This leadership is not all about telling others what to do. “Put these instructions before the brothers and sisters” is what Paul writes. William Barclay in his commentary on this letter describes the word for “put before” or “lay down” like this – “It does not mean to issue orders; it means rather to counsel, to advise, to point out, to suggest. It is a gentle, a humble, and a modest word. It means that the teacher and the leader must never dogmatically and pugnaciously and belligerently lay down the law. It means that he (or she) must not issue his instructions with the dogmatism of a dictator or the arrogance of a tyrant. It means that he must act rather as if he was reminding men (and women) of what they already knew…The guidance which is given in gentleness will always be more effective than the bullying instructions which are laid down with force.”
Reminding people of what they already knew. I often like to say that the things I’m speaking of are not something we didn’t already know. How well do we know them, is the question. How well do we know them in our hearts? For the truths of the good news of Christ to be planted ever more deeply in our hearts. This is that for which we pray, isn’t it? In order for the Holy Spirit to work this planting in us, we need to be reminded.
We need to be reminded constantly of course. I need to be reminded. These are words to a Christian leader, yes, but they’re words to all of us. You’ve been nourished in the faith, Paul writes to Timothy. You came up in it through your mom and your grandmother. Wonderful! Don’t sit on your Christian laurels. We were talking recently in one of our Bible studies about how one of the ways we might drift is to never move beyond what we learned in Sunday School as a child. Have nothing to do with profane myths and old wives tales. What might these things be today? Endless speculation about the end of this age? Questions about the divinity of Christ? Preachers standing at the pulpit and telling people how they should vote, or where to get their news? How do we avoid these things and hold fast to our calling?

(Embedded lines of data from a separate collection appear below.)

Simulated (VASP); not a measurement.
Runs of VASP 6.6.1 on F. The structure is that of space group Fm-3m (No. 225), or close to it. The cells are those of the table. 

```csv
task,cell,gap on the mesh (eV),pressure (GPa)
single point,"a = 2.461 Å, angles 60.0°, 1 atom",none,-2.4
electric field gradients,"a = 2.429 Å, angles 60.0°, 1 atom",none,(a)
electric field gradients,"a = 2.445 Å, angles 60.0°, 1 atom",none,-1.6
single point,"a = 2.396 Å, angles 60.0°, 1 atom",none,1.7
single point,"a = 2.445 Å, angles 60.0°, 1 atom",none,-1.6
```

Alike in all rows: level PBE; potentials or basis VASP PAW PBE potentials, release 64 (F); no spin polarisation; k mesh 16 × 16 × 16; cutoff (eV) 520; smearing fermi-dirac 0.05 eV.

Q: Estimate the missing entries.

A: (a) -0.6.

Training. Train yourself in godliness. This word that’s been translated godliness here is also translated piety. It’s also translated religion. I know we hear things like “It’s not about religion man, it’s about a relationship.” It’s about a relationship with Christ, this is true. The thing is we need to nurture relationships. We need to tend to relationships. If I say to you “You know I really treasure our relationship” and make no contact with you or effort to see you, it might seem that it’s mostly talk on my part.
Train yourself in this thing the same way an athlete would train. Physical training is of some value, yes. It’s good. It can become a faith in and of itself of course. A faith in our own strength, or how good we look or whatever. There’s nothing wrong with physical training unless you end up like the mirror guy from the Planet Fitness ad.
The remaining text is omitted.